Arts & Leisure

“House With A Clock” is right on time

“THE HOUSE with A Clock In Its Walls” stars Jack Black, Cate Blanchett and Owen Vaccaro.

By Jim Tortolano

It’s not easy to strike a balance between horror and comedy. That’s such a fine line that in many cases it tips awkwardly to one direction or another.

Being able to adroitly negotiate that territory is one of the principle pleasures of “The House With A Clock In Its Walls.”

Directed by Eli Roth and written by Eric Kripke, “Clock” has many of the aspects of the Harry Potter stories and – in general – improves on them. It’s about an orphan, Lewis Barnavelt (Owen Vaccaro) who is sent to live with his eccentric uncle, Jonathan Barnavelt (Jack Black) in the proverbial scary house.

It’s not long before Owen discovers that Uncle Jonathan – and his friend Mrs. Zimmerman (Cate Blanchett) – are more than just, uh, unconventional. What follows is a growing bond among the three, a new vocation for Owen and the slow unfolding of the sinister plot they all end up confronting.

There is a lot to admire here. The “bad guys” have a reason for their nefarious actions, unlike many other similar tales in which the villains are evil simply because they are evil. The longing to be accepted, the peril of phony friends and the pain of loss are all touched upon with eloquence that never becomes maudlin.

The special effects are delicious, and there’s enough genuinely creepy stuff here to satisfy most fans of the scary movie without tumbling into blood porn. A warning here, though: while based on a young adult book, this is not a film for young kids. Some nimrods brought pre-schoolers to the cinema and those munchkins wailed in terror at some of the later scenes.

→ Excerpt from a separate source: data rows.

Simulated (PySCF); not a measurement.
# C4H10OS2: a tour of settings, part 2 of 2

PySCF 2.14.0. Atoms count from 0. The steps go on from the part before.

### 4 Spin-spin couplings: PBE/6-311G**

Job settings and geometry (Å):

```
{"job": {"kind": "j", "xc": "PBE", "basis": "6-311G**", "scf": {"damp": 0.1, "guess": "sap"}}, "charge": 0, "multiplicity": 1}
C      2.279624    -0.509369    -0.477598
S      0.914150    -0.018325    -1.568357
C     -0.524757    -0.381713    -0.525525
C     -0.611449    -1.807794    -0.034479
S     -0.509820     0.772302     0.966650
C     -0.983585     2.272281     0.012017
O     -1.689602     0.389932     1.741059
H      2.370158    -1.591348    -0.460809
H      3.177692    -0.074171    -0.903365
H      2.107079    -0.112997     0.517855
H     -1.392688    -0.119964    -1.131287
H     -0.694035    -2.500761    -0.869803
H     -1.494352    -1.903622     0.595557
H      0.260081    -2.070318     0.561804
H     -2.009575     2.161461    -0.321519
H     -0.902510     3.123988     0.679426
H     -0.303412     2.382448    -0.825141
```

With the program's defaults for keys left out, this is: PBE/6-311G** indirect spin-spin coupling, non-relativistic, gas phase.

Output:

The lead roles are inhabited expertly, although it’s difficult to watch Jack Black and not see the manic energy he displayed in “School of Rock.”

There’s probably not a series of films, action figures and Halloween costumes coming from “Clock,” but this film is as good or better than any of the later films from the Hogsworth merchandising empire.

“The House With A Clock In Its Walls” is rated PG for magical violence, some scary images and crude humor.